As I see it, we do not engage the inner work in order to be enlightened and live a happy life. That is not the meaning of realization. Realization means finding out what is really here now. When you find out what is really here, it becomes obvious what to do and how to live. And then, if you do it, if you are courageous enough, lionhearted enough, to venture into the unknown, which means nothing but letting go of what you know, then you realize that the world you live in is a world of mystery, a world of wonder, a world of beauty. The world is magic. If we allow ourselves to see the world without our ton of cabbage, what we see is full of wonder and mystery all the time. It’s beautiful, colorful, magical, transforming each moment. – Diamond Heart Book Five: Inexhaustible Mystery, ch.7

Inner realization is a process of shedding, of losing what one takes oneself to be, to ultimately become what one is, without need for any external support, not even one’s mind. This description is not metaphorical; one actually experiences the disappearance of great realms of one’s identity. As one goes deeper and deeper, one realizes that one is shedding concepts that one had taken to be absolute truths. The shedding of all concepts is the realization of the Nonconceptual Nameless Reality, what is. Nothing can be said to describe it because one can only use concepts to describe. – The Pearl Beyond Price: Integration of Personality into Being, An Object Relations Approach, ch.38

Understanding soul and essence, and the relation between them, clarifies such confusion. Soul grows and develops. She does this by actualizing her potential. The central potential she needs to actualize is her essence. Realizing her essential nature she is enlightened. Her essence is her deepest and most central potential, but it is a particular potential, one of the elements that constitute her potential. Essence does not have potential, for it is the ground of all potential, the ultimate nature. Realizing essence we recognize we are primordially and fundamentally immaculate and complete. The soul develops, and her spiritual development is the actualization and realization of essence. But in the state of self-realization, development does not make sense, for we are then essence, which is perfection and completeness itself. – The Inner Journey Home: Soul’s Realization of the Unity of Reality, ch.5

The awareness of the existence of the soul’s true nature constitutes the core understanding in all major spiritual teachings. The primary understanding in any authentic experience of spiritual realization is that our soul (our self, our consciousness) possesses a true nature—its essence. Being is the essence or true nature of the soul, as it is of all manifestation. In the Diamond Approach, we use the word Essence to refer to the specific experience of Being in its various aspects when it arises as the nature of the human soul.
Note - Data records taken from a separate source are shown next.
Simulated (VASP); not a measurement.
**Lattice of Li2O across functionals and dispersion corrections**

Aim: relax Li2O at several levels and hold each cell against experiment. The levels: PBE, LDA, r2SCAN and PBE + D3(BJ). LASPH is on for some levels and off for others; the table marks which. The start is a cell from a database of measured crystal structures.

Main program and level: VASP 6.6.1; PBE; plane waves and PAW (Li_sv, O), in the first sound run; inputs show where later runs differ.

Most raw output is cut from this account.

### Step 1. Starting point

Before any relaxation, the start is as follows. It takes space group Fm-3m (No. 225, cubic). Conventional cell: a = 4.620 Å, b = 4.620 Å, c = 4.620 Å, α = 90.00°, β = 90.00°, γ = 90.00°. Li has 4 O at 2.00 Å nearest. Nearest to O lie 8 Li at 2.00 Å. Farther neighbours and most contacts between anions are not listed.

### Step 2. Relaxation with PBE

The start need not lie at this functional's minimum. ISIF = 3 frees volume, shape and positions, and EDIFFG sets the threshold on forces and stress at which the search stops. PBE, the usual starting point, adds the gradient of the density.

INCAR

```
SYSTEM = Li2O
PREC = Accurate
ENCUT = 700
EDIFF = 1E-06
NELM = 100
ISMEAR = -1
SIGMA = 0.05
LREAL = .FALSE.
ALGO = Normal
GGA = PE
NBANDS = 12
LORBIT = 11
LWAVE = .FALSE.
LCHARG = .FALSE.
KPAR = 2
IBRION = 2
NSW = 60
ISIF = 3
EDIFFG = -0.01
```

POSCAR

We experience ourselves as Essence if our experience is free, unfabricated, and spontaneously arising. If our experience of ourselves is not dictated or determined by any external influence—that is, by any influence extraneous to the simplicity of just being—we are the essence of who we are. True or essential nature, therefore, refers to how the soul experiences herself when she is not conditioned by the past or by any mental images or selfconcepts. We experience our essence when we are simply being, instead of reacting or conceptualizing our experience or ourselves. – Spacecruiser Inquiry: True Guidance for the Inner Journey, Ch. 1

We are like the river that doesn’t know it is fundamentally composed of water. It is afraid of expanding because it believes that it might not be a river anymore. But once you know you are water, what difference does it make whether you are a river or a lake? – Spacecruiser Inquiry: True Guidance for the Inner Journey, Ch. 1

To establish a particular realization or awakening or dimension basically means to be free from the obstacles that hinder our being in that condition and to integrate the support of true nature for that condition of realization. We don’t establish realization by thinking about it, concentrating on it, or doing practices that always evoke it. Our work is more about seeing the obstacles to realization, making them transparent by recognizing and understanding each one of them. And because the individual consciousness does not have the inner support to allow itself to be present in a way that can recognize realization for what it is, we also work to integrate the support for the realization.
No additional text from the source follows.